As Eurozone finance ministers meet to discuss the debt crisis in Greece, Channel 4 News Business Producer Ben King examines how the bailout affects Britain.
There are two ways in which the Greek crisis affects Britain. Directly, the contribution to the bailout of Greece is relatively small.
The last bailout came from two sources. The Eurozone, which does not include Britain, contributed 80bn euros. Another 30bn euros came from the International Monetary Fund (IMF), a body of which the UK is a member.
It holds around 4.5 per cent of the shares in the IMF, and thus the taxpayer stands behind a 4.5 per cent of the IMF chunk of bailout – a sum which comes to slightly more than £1bn.
Greece is now negotiating a second bailout, thought to be around the same size as the first. And the Chief Secretary to the Treasury today indicated that Britain’s input to the Greek Bailout 2.0 would again be limited to our contributions via the IMF. “There’s simply no proposition on the table for the UK to contribute beyond that IMF involvement and I don’t expect there to be one,” Danny Alexander MP told Sky News.
Read more: Bailout or default for debt-laden Greece?
But these sums are dwarfed by the potential damage the bailout could do to our banks and the stability of the international financial system. British banks have a 13bn euro exposure to public and private borrowers in Greece. French banks have a much bigger exposure – 53bn euros and German banks are exposed to the tune of 34bn euros.
Should Greece admit that it can no longer pay its debts, International banks would have to recognise massive losses on the loans they have made to Greek banks. Many of those loans will be insured by other banks – through an instrument called a Credit Default Swap – and the insurers would face massive losses themselves. Britain’s financial institutions would definitely be exposed to these losses too.

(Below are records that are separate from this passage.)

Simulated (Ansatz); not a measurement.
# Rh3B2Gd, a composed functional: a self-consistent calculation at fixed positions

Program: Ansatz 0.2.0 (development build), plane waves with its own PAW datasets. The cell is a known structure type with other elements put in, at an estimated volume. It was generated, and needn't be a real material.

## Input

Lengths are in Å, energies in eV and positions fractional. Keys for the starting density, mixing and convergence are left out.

There is also great uncertainty about who will actually end up with the losses, once all the insurance policies have settled. And this uncertainty could lead to a collapse of confidence which would be even more damaging than the losses themselves.
European and British banks are only just recovering from the damage caused by the financial crisis of 2008. Another round of heavy losses would hit them further, and more state bailouts could be necessary.
There is a serious risk that a crisis in Greece could precipitate a further loss in other Eurozone countries which are also struggling to repay government debts – Ireland, Portugal and Spain.
The obvious comparison is the collapse of Lehman Brothers in 2008, which caused massive losses, compounded by a climate of uncertainty and fear about who had lost what.
This is not mere journalistic hyperbole. In April a board member of the European Central Bank, Juergen Stark, made the comparison himself: “In the worst case, the restructuring of a member state could overshadow the effects of the Lehman bankruptcy,” he wrote.
Greece owes 340bn euros – one and a half times the size of its economy – and most commentators agree that the loans are so great that they can never be repaid. But European governments hope that the moment of reckoning can be delayed, to a time when the continent’s banks are stronger and better able to withstand the shock which increasingly looks inevitable.
But that depends on the Greek government being able to withstand the howls of protest from the streets, and increasing dissent within Greece’s Parliament. If the government falls, Europe’s financial system will face its day of reckoning sooner than its politicians would wish.